Lake Rotoehu is located on SH 30 between Lake Rotoiti and Lake Rotoma. The lake has a total area of 800 ha and a catchment of 4710 ha. The catchment is around a third forestry, pastoral farming and native bush. The average depth of the lake is 8 metres and the deepest point of the lake is 13 metres.
Lake was formed around 8500 years ago and it has no surface outlet. The discharge from the lake is via groundwater - flowing towards a northerly direction. The historical meaning of Rotoehu, "turbid or murky" water, implies that the lake may never have been clear. The water quality remained fairly stable until 1993 when the level of nutrients and algae rose dramatically. This was attributed to a drop in the water level and a warm summer. It is a shallow lake with geothermal inputs, and nutrient levels remain high.
In the 1960s, lake researchers noted that the algal production in the lake was occasionally sufficient to cause algal blooms to develop . This is an indication that Lake Rotoehu was nutrient enriched to probably a mesotrophic state about this time. Water clarity was reduced by about one metre, and the oxygen content in the bottom waters dropped to low levels in summer, into the 1970s . This water quality change reflected the land use changes in the catchment over these decades from native bush and scrub to pasture.

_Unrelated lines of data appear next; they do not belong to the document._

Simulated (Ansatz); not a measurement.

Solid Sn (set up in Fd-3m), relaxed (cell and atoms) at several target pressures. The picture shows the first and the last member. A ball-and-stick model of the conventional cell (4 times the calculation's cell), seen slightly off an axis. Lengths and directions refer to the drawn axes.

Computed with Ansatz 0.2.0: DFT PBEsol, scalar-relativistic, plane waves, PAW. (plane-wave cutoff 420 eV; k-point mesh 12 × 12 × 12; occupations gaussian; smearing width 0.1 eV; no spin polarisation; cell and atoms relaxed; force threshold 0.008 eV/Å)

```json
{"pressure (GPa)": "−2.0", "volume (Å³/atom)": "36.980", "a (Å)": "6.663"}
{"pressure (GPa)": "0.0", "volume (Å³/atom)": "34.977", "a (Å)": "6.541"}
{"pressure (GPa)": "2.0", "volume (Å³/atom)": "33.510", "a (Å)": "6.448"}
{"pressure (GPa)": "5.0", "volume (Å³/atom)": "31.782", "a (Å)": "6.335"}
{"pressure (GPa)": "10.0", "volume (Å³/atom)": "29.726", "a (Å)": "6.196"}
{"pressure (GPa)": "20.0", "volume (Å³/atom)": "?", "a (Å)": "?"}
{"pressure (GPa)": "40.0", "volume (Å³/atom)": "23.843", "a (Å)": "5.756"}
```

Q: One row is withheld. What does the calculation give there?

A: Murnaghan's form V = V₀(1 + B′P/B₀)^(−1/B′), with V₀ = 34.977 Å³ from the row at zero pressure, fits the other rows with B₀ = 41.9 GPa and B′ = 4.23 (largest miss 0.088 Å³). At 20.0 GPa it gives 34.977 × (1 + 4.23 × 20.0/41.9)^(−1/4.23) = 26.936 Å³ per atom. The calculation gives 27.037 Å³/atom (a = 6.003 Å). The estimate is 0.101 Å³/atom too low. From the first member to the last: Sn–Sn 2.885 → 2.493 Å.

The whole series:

The small communities around Otautu Bay, Kennedy Bay and the rest of the community have a very strong affinity with the lake. Most lake use is by local residents, particularly boating and fishing. These communities are saddened by the algal blooms and hornwort infestations that have plagued the lake since 1993. While local residents are willing to help with restoration of the lake, they believe Environment Bay of Plenty needs to focus and direct efforts to fix up their lake and return it to pre-1993 or better water quality.
Water quality in Lake Rotoehu sitting above its target TLI. While actions over the last few years including phosphorus locking and weed harvesting have been taken there is still more work to be done.